ACLU appeals in case alleging West Virginia trans teen harassment
CHARLESTON, W.VA. -- Lawyers for a transgender teenager in West Virginia on Friday appealed the dismissal of a lawsuit that accused an assistant principal of harassing the student for using the boy's bathroom.
The American Civil Liberties Union's West Virginia chapter said it's "not done fighting for justice" for client Michael Critchfield after the case was tossed by a judge last month.
The lawsuit alleges Liberty High School Assistant Principal Lee Livengood followed Critchfield into a boy's bathroom in 2018 and said "You freak me out" and "You shouldn't be in here." Critchfield said he also was ordered to prove his gender by using a urinal. He was 15 at the time.
Livengood was suspended with pay but was later allowed to return to his position. The school board then voted not to renew his contract at the end of a three-year probationary period, but reversed itself a month later and reinstated him.
"Let's remember that Mr. Livengood's abhorrent behaviour and the board of education's failure to ensure a safe environment exists for Harrison County students is what led to this litigation," said Loree Stark, legal director for the ACLU chapter.

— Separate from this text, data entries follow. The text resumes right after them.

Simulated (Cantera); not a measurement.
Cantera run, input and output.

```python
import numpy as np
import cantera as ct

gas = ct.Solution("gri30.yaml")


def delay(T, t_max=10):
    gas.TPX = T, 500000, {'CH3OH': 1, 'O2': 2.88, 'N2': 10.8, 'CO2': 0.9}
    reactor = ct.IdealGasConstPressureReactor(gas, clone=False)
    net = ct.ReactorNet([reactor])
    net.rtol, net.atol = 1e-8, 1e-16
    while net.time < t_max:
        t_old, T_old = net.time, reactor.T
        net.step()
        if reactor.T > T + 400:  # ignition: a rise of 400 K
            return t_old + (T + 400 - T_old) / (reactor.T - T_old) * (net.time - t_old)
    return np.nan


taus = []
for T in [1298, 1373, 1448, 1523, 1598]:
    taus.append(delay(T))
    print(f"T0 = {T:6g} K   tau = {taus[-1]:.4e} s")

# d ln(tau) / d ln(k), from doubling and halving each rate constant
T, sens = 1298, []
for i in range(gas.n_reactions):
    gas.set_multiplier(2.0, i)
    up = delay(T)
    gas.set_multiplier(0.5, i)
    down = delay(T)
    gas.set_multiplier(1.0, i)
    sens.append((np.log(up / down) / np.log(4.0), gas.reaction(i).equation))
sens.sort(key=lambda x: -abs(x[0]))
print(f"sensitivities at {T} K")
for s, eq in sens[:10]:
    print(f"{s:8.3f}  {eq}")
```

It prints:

The lawsuit argued that the school board failed to crate a safe school environment. It sought unspecified damages and wanted to prohibit Livengood from having contact with Critchfield and his family.
In dismissing the case, Harrison County Circuit Judge Chris McCarthy ruled that the school board was immune from Livengood's actions.
Livengood's lawyer has said his client did not know about Critchfield's gender identity and wasn't told about an arrangement Critchfield had with the principal to use the boys' restrooms.